She was walking around and shouting. At first, it was a Bruce Lee cat-purr (I don’t know why, I kept encounter kids that has a deep fetish for Bruce Lee’s yell) and then, she began to talk to herself. I do understand that some kids actually has that kind of “imaginary friend” shits, but trust me, this is no imaginary friend shit. I think she can see dead people (or maybe somekind of invisible alien). She was like chatting with the air, and even danced by herself. Frankly speaking, she was damn annoying. Even Emily felt that too… she even quoted “Damn, that kid is annoying. Let’s beat her up.” Alright, I made that up, Emily’s not really that violent. And her father, was like playing deaf and blind about her daughter’s misbehavior.

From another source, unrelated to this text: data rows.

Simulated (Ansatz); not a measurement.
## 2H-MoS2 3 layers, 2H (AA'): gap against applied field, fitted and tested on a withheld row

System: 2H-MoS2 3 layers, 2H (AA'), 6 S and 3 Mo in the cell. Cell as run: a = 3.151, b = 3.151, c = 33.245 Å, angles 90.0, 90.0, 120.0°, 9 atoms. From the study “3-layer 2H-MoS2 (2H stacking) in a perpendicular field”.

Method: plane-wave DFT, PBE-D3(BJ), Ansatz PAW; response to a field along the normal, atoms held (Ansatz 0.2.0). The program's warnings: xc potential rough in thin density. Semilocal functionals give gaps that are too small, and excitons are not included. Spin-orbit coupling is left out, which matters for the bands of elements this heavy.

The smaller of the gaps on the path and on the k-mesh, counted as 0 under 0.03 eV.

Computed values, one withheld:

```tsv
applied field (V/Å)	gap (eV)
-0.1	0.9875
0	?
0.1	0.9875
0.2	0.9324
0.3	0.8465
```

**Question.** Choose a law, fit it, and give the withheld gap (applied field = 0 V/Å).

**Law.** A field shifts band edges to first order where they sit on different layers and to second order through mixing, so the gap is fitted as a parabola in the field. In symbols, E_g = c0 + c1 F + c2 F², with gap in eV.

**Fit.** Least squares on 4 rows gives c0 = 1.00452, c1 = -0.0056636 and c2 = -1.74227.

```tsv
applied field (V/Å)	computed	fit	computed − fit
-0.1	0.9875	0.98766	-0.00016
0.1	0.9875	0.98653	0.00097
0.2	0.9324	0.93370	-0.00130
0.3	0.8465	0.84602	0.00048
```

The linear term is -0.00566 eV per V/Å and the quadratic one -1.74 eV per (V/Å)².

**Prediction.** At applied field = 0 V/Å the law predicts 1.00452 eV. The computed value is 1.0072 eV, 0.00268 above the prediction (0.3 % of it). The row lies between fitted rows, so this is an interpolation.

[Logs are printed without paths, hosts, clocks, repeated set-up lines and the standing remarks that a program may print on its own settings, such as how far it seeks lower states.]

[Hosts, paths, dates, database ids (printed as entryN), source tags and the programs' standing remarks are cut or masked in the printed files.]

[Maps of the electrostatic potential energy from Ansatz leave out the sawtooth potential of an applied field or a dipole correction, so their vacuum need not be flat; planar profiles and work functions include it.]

Bloody hell. I don’t understand how some people can ignore their own kid’s eccentricity. I am very sure that the kid’s weird. And I seriously think that the father should do something about it … like giving her a hard spank before interrogating her who’s the invisible friend … or get her to a nearby psychiatric ward for treatment.

Ok, I then headed my way to the bank, because I need to withdraw a couple of millions to feed the poor. While I’m looking for a place to park Lorraine, I suddenly saw 4 blokes running in a very ardent manner - across the street in front of my car, jumping over the divider and a couple of them sprinting on the right side of the pedestrian walkway. I quipped to Emily :

“That’s an Olympic spirit.”
“I think they’re chasing some snatch thief.”

Emily’s got a point - as chasing snatch thief is one of Malaysian’s favorite past time recently. It provides a comprehensive workout, plus, you get to be hero at the same time. It’s fast becoming a general hobby.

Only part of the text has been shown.